Dear Diary: Come Home

ddk0112

On Sunday, I rented two film titles that seem to go together in my mind, and discovered that I’m  not the only one: on each DVD, the final preview before the feature is the other movie.

It was only when I watched these movies that I remembered why I wanted to see them again. Junebug: Amy Adams and Alessandro Nivola. I don’t think that I knew who either of them were when I saw Junebug the first time. Thumbsucker: Tilda Swinton and Walter Kirn. Walter Kirn isn’t in Thumbsucker, of course; he wrote the novel on which it is based. (He is in Up in the Air, though, even though he’s not credited — I’m sure that he is! I’m probably wrong, though, since IMDb never misses these things. What’s this? Walter Kirn is in Thumbsucker. But that’s not why I wanted to see it.)

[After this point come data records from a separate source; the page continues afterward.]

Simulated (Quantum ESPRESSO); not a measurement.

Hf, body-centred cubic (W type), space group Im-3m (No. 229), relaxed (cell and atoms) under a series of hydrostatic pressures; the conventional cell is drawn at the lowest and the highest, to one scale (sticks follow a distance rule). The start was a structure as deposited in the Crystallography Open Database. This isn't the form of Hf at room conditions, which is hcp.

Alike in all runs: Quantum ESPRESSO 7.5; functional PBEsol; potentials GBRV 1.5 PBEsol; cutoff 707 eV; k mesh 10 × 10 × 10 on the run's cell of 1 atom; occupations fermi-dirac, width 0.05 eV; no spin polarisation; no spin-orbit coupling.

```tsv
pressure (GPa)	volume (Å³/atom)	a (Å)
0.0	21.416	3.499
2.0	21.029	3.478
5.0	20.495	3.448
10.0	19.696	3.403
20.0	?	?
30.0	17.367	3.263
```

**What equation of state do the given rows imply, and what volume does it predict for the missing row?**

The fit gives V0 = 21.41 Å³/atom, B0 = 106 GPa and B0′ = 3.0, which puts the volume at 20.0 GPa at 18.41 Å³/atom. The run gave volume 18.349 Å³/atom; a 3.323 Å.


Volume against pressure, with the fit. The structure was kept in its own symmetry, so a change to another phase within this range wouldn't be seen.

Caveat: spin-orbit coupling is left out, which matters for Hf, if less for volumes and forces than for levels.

I remembered the atmosphere of Junebug fairly well, but I wasn’t sure that I’d seen Thumbsucker before until it started — the old names-and-faces problem.

Considering the number of DVDs that I own, and the rashness with which I acquire new ones, it might seem odd that neither of these pictures is in my library. It didn’t seem odd to me though, as I sat through them a second time. Thumbsucker is something of a bad dream, and Junebug is a nightmare.

Thumbsucker begins, for me, when Justin (Lou Pucci) gets the acceptance letter from NYU. It ends about five minutes later, with the credits. Most of the film is an exercise in throat-clearing, and that seems to be the point: isn’t America’s throat interesting? And isn’t Oregon beautiful! Although I like almost everyone in the very strong cast, nobody does much of anything that’s interesting. (Tilda Swinton is interesting just sitting in a chair, but she’s so much more exciting in The Deep End that the unavoidable comparison makes Thumbsucker seem very flat.) Poor Lou Pucci, with that lanky hair, bears an unsettling resemblance to Tippy Walker, the poor little rich girl in The World of Henry Orient.

Junebug also has a very strong cast, but it’s also put to great use. Amy Adams, Celia Weston, Alessandro Nivola — all wonderful. Embeth Davidtz is really luminous as the international sophisticate (“I was born in Japan.”) for whom central North Carolina is just another exotic location. I missed this the first time. I imagined that her character, Madeleine couldn’t stand being in her new husband’s family home, and must be dying to get back to Chicago. But Madeleine has seen stranger places, and she knows how to take a deep breath, somehow assured that she’ll be home soon enough. I must think of her the next time I’m in an unaccustomed setting. (It won’t do any good; I’m massively uncomfortable wherever I can’t speak freely.)

But the Junebug act that fascinated me earlier this evening was Ben McKenzie. I have no idea why. His character, Johnny Johnsten, is nasty little cracker in the making, an overflowing toilet of sullen resentment and off-loaded blame. He has made his mind up to be defeated, and at some point this will make him dangerous. How Mr McKenzie managed to make Johnny cutely pathetic and warmly funny, I have no idea. Perhaps he reminded me of someone I knew in Texas.

And then there was that hymn, “Come Home,” that Mr Nivola’s character is persuaded to sing at a church supper. This time, I got the hymn, too.